There is a sense in which all history is world history.

2. We Are Part of a Much Larger Story than We Realize

Zoom out on the Expanded Timeline far enough to see the entire period of recorded history (3000 BCE/BC–2020 CE/AD), and you’ll be struck by how comparatively brief “modern” history is.

Of the modern nation states we know today, it is surprising how many were established or took their current form in the last 100 years or so. Among post-monarchical republics, the United States is among the most venerable at only 244 years old. These are mere blips when compared with empires and civilizations which lasted for hundreds or even thousands of years. When we consider how short-lived our modern civilizations really are, the chronological snobbery to which we moderns are so prone suddenly seems incredibly foolish.

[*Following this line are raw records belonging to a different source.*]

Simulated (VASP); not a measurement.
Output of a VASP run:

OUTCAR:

3. Utopia Means “No Place”

When Thomas More (who is on the Expanded Timeline) wrote about an ideal society, he named it “utopia”, from the Greek meaning “no place.” Those who want to look back to some period of history as an ideal time are sure to find that their utopia had its dark underbelly. All those historical figures we may want to regard as “good guys” inevitably turn out, upon further investigation, to be deeply flawed. On the other hand, it is often surprising how often the “bad guys” end up making contributions most of us would regard as positive. Historical figures don’t always—or even often—divide neatly into heroes and villains, no matter how much we may want them to.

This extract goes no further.